So, the presumed attack (not against individuals, but to defeat the system) is
1. Identify some innocuous pictures that many many people have (memes, Beyoncé, whatever).
2. Produce CSAM.
3. Mangle it such that it is still CSAM visually, but NeuralHash-collides with the innocuous pictures from step 1.
4. Distribute.
5. Wait until they are (via some other mechanism) a) identified as CSAM, b) added to the NCMEC database, c) added to the Apple on-device database of blinded hashes in some iOS update.
6. Millions of people are suddenly incorrectly flagged for exceeding the threshold by NeuralHash (since they have the innocuous pictures in their library), and the review teams are flooded and can't pick out the small number of actual CSAM holders.
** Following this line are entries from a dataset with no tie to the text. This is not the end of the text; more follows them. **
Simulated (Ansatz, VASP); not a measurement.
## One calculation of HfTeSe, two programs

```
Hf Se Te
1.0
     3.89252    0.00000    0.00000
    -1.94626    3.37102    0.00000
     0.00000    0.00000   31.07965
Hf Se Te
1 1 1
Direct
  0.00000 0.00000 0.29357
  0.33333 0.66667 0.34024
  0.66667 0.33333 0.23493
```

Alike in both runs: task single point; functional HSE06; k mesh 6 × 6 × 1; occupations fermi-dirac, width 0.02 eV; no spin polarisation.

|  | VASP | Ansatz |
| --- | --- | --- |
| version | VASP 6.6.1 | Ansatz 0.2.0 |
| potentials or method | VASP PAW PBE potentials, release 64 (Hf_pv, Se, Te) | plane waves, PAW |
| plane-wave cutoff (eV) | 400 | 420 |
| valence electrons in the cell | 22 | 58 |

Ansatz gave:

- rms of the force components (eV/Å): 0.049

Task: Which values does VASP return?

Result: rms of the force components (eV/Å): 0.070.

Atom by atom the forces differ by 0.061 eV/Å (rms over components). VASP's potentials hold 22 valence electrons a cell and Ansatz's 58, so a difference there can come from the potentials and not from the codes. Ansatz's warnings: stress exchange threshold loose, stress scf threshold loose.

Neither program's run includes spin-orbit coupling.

That is not without a certain elegance. However, it seems to me that
A) it is predicated on the assumption that you can easily mangle pictures to NeuralHash-collide with a desired target picture (out of a set of widely circulating innocuous pictures) without deteriorating the visual content too much.
B) it would be quickly defeated by amending the 2nd tier algorithm (between NeuralHash and human review), though, as you highlight, that might be tricky given that the team working on this presumably only has access to the innocuous false positive collision image, not the (purposefully mangled) CSAM.